Feds may further target fuel as national carbon tax looms
Posted: October 20, 2016 by Dave Nesseth
MONCTON, NB – Climate change is fundamentally altering the way companies are doing business, a leading climate researcher told the trucking industry Wednesday about Canada’s move towards a national carbon tax framework where polluters pay.
Earlier in October, the federal government indicated that all provinces must have a carbon pricing plan in place by 2018 that meets a minimum of $10 per tonne, rising by $10 per year to a cost of $50 per tonne of emitted carbon dioxide by 2022.

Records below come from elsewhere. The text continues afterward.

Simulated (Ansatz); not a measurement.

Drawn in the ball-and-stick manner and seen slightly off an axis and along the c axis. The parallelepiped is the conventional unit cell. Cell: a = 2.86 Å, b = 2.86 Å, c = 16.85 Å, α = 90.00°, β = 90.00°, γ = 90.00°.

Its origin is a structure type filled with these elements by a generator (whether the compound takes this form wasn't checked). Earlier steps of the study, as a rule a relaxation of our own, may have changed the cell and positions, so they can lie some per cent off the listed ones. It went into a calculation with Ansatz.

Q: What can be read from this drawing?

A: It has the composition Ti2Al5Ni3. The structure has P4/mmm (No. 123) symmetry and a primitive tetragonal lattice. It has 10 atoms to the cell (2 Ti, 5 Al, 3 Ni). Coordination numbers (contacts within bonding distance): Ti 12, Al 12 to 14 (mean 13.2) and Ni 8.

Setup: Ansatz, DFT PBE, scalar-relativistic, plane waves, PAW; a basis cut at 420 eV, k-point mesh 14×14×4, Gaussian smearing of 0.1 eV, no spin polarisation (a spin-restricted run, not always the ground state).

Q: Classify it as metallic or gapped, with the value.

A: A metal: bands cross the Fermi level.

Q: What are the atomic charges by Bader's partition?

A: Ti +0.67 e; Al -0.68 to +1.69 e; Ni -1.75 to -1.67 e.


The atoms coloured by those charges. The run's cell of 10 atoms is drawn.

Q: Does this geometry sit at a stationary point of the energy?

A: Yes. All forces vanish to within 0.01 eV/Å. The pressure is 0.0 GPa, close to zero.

As Canada’s second worst offender for greenhouse gas emissions (GHG), the transportation industry comprises 23% of the country’s annual GHG output. Within the sector, freight trucking accounts for more than 54 megatonnes of GHGs each year, specifically representing 7.5% of Canada’s annual GHG emission total, according to Environment Canada. GHGs are gases that allow allow heat from the sun to enter the Earth’s atmosphere, but prevents it from exiting, like a greenhouse.
Joe Rogers, Delphi Group director of research and technology services, who holds a doctorate in chemical engineering, told the Atlantic Provinces Trucking Association’s Transportation Summit in Moncton, NB, that companies are beginning to analyze GHG outputs throughout their supply chain.
“As you go through the supply chain, carriers are only going to represent a piece of that, but I can think of some specific examples of clients who are looking at their carriers because it’s a significant enough a piece of what they do. The issue is how widely you want to cast your net when you’re looking at these issues,” said Rogers from the boutique consulting company.
Rogers said the primary backdrop for Canada’s $37-billion-dollar trucking industry is the reality that fuel comprises some 35% of the industry’s total operating costs. He speculated that the feds could introduce a stricter mandate for minimum renewable fuel content, but even if that doesn’t happen, fuel continues to be a target, and regulations are bound to increase even further if Canada expects to meet its GHG reduction targets, predicts Rogers.
“Everything that’s on the table still does not meet Canada’s target. You end up with gaps between what we say we’re going to do, and what we actually need to do,” warned Rogers, calling it an “ambition gap”. “Fuel consumption is one of the places the government can do more,” he said.
Under the Liberals current plan of introducing a minimum carbon tax of $10 per tonne, it would mean a 3.5 cent increase to the price of diesel in 2018, increasing annually up to an additional 14 cents per litre by 2022, when carbon would be priced at $50 per tonne of carbon dioxide.
“It has been proven that this is a good way to stop major emitters from fuelling climate change and threatening the entire planet,” Prime Minister Justin Trudeau told the House of Commons on Oct. 3, as he unveiled the national carbon tax timeline. The announcement prompted three provincial environment ministers to leave the session.
In the 2016 federal budget, Trudeau allocated $2 billion for a Low-Carbon Economy Fund.
British Columbia, Alberta, Ontario and Quebec already have a direct tax on carbon or utilize a cap and trade framework. Rogers said that while polluters pay a carbon tax equally, a cap and trade system is more focused on isolating where GHG reductions can be made with the smallest financial impact on companies.
Under the new Liberal plan, provinces will be able to maintain their current carbon plan if it meets the minimum of the pending federal carbon plan, or otherwise shows “equivalency of effect”.
“It may be streamlined for Canada in the future, but for now everything will change when you cross a border,” said Rogers, who noted that policy differences may get quite complicated from province to province. “Very significant policies and reductions need to come into place from the world’s largest emitters.”
Revenue raised from the carbon tax is reinvested into green infrastructure, consumer rebates and renewable energy projects.